The solar panels provide the necessary power for the satellite. At times when the solar array is not illuminated by the Sun, a lithium-ion battery delivers the power required.

One S-band communication antenna was mounted on each wing. One faced upwards and one downwards so that full spherical coverage was achieved. The wing that pointed towards space carried two GPS antennas.

The satellite comprised a central octagonal tube with seven internal floors that supported the equipment and electronic units. Two of the floors supported the gradiometer, which was mounted at the heart of the satellite close to its centre of mass. The spacecraft structure was built largely of carbon-fibre reinforced plastic sandwich panels to guarantee stable conditions under varying temperatures and at the same time to limit mass.

The satellite had to cope with large temperature variations – GOCE encountered two eclipse phases per year with maximum eclipses that lasted up to 30 minutes. Temperature control was achieved mainly through passive means such as coatings and blankets and active control by heaters where necessary. The internal equipment was protected from the hot solar panels by multilayer insulation blankets, which were positioned between the solar panels and the main body of the satellite.

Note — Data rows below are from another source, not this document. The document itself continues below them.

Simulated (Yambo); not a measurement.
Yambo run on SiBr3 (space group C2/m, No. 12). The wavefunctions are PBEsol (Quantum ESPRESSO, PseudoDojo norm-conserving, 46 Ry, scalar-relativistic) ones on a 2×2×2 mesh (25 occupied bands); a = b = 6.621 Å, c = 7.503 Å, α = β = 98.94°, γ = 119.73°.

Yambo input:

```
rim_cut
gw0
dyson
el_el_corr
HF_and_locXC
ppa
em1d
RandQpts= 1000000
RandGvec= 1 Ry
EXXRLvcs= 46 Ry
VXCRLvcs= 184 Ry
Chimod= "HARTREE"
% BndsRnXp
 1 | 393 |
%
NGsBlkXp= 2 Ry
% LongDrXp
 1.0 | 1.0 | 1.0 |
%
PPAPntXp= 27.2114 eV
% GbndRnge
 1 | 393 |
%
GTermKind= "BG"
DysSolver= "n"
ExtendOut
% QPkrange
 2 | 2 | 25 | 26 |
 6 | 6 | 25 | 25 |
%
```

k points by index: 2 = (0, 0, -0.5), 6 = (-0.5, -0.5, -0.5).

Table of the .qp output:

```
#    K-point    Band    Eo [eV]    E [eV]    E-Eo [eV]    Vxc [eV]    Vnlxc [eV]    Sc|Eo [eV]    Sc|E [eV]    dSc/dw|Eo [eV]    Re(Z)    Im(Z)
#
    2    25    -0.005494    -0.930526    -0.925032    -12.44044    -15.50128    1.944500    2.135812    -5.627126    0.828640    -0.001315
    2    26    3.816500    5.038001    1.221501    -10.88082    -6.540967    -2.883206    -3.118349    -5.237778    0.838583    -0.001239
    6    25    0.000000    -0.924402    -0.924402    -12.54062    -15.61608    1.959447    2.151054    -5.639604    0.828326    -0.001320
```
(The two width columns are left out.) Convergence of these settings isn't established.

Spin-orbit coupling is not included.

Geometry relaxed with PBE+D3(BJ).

The cold side, which faced away from the Sun, was used in part as a radiator to dissipate heat into space. The external coatings, in particular those situated in the direction of flight, were protected from high atomic oxygen flux, which would otherwise erode unprotected materials very quickly at this low orbit.

Owing to the need for stringent temperature stability  (in the range of milli-Kelvin for the gradiometer sensor heads), the gradiometer was decoupled thermally from the satellite, having its own dedicated thermal-control system.